Students
We collaborate with local university students on research projects, offering mentorship and real-world application of their academic knowledge. These partnerships bridge the gap between academic learning and practical application, fostering innovation and growth for both the students and our team. Below are thesis opportunities for students to contribute to cutting-edge advancements while gaining practical experience.
Thesis opportunities
Optimizing Document Chunking Strategies for Enhanced Contextual Retrieval in Compound AI Systems
Research optimal strategies for splitting documents into chunks for contextual retrieval. Analyze how chunk size, boundary definitions, and overlap techniques affect retrieval performance across different document types and query patterns. Explore the trade-offs between granularity and context retention, and the impact of aligning chunks with natural language boundaries. Investigate dynamic approaches to optimize chunking based on document characteristics. Additionally, assess strategies that can further improve performance by prioritizing the most relevant chunks.
A Comparative Study of Multimodal Models and Traditional Machine Learning Approaches for Financial Document Layout Analysis
Compare the performance of multimodal AI models against traditional machine learning approaches in extracting and interpreting specific fields from financial documents. Focus on tasks such as layout analysis of financial statements, invoices, and receipts, as well as information extraction from complex financial document formats. Evaluate the models on criteria including accuracy of field extraction, ability to handle diverse document layouts, robustness to noise or poor image quality, and generalization to unseen document types. The evaluation process will be conducted using Kubernetes-based training pipelines.

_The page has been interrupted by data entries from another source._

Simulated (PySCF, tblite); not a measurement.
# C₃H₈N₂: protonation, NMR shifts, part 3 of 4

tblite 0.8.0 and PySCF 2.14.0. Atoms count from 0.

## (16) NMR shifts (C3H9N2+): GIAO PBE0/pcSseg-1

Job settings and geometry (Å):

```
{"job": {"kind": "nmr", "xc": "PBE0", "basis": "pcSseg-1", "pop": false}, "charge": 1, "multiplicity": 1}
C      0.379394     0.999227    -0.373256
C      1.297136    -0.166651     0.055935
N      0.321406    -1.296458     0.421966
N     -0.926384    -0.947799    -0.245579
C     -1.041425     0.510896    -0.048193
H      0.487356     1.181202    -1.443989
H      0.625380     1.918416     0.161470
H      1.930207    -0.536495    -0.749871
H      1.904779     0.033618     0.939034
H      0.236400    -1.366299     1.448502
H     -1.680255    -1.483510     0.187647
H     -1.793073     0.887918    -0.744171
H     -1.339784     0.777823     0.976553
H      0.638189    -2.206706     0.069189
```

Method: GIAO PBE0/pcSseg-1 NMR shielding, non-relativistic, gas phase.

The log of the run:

BM42 vs. Conventional Methods: Evaluating Next-Generation Hybrid Search Techniques for Information Retrieval
Conduct a comparison of the BM42 hybrid search technique against traditional methods like BM25 and dense vector search, using real-world datasets for evaluation. Examine how BM42’s combination of transformer attention weights with inverse document frequency (IDF) impacts retrieval quality, particularly in handling complex queries, domain-specific terms, and out-of-domain scenarios. Evaluate the method's performance in addressing knowledge gaps present in sparse vs. dense data distributions.